I have fond memories of my time in this employment, and it is perhaps more frequently in my thoughts these days as the vote for Scottish secession comes potentially closer.

Who knows which way the Scots will vote, and far be it from me to second-guess them.

But I do have personal experience of that peculiar sense of Scottish nationalism, in that working for a National Scottish company, I did experience at times what can only be described as racism.

I was told to my face on one occasion that the job I was doing should be done by a Scot, but when I spoke about this to my boss, who was also an Englishman, he reassured me and said quite simply that they had appointed the best person for the job.

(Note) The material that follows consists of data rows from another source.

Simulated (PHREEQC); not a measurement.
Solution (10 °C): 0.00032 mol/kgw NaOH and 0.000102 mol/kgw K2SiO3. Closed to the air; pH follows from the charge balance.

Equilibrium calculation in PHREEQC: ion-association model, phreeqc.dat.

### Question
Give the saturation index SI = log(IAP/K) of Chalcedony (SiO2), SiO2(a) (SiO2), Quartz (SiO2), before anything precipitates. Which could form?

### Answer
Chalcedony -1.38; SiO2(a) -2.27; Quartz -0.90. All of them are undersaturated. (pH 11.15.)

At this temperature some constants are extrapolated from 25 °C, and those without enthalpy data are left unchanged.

What this has reminded me of our those experiences that I had living in Scotland, almost exclusively positive, as Leith in Edinburgh was definitely on the up during my time there, thanks primarily to the fact that a new Scottish office building had recently been constructed in the port area, as a preliminary to the construction of the new Scottish Parliament building.

This meant that the flat in which my wife and I lived was within 400 yards of an extraordinary selection of world class restaurants, most of which had been opened in the wake of the transformation of the old port as part of the general tidying up of a depressed part of Scotland’s capital.

We loved eating out, and we truly had an incredible selection within short walking distance of where we were living.

This was a purpose built block of flats, but constructed in about 1816. The style of apartment is particular to Edinburgh, and would be described as a drawing room flat.

In short, this meant high ceilings and a huge living room.

We had a period shutters and a truly gigantic living room, that gave us spacious living, and good views from our second floor position.

Another proposed development that happened whilst we were in Edinburgh was the location of a permanent mooring for the Royal yacht Britannia, in the Port of Leith itself, with an associated shopping mall linked to a mooring station for transatlantic shipping.

This certainly added to reasons why people might visit Leith, and perhaps explains why when we left Edinburgh, we made a small killing on the sale of our flat, after owning it for just three years.

Of all of the restaurants available to us, perhaps our favourite was a small French restaurant, the name of which escapes me.

This was located just a little out of the way in the conversion of one of the many old warehouse buildings that would have served the merchants of the port.

It was an excellent conversion, and whilst we never ate upstairs, there was apparently an upstairs room that could be used for functions is required.

But we quickly felt completely at home in the beautifully and simply designed ground floor restaurant, and we seemed never to have a problem getting a table.

Service was attentive and efficient, and the linen was crisp and white.

And the food. French influenced but of the minimalist and uncluttered by sauces, but beautifully presented on a fabulous selection of square white plates.

It became a home from home for us, and though not as inexpensive as we might have liked, it became the place that we regularly dined weekly at, and if occasion presented itself, at the least excuse.

I remember precious little detail of the menus, but then, this is not a restaurant review. Suffice that the food was excellent and to our taste.

I remember that the restaurant was presided over by the portrait of a woman, that was I think uncompleted. But this only added to the sense of the space, and it may have been a genuine period antique, though it may equally have been painted only recently but with an accomplished hand.

Everything about the place spoke of style, and no wonder that we wished we could eat there on a daily basis.

I wonder sometimes if it still exists, though it matters not as it remains one of my fondest memories of time spent in Scotland.

And in the land of memories, nothing need change.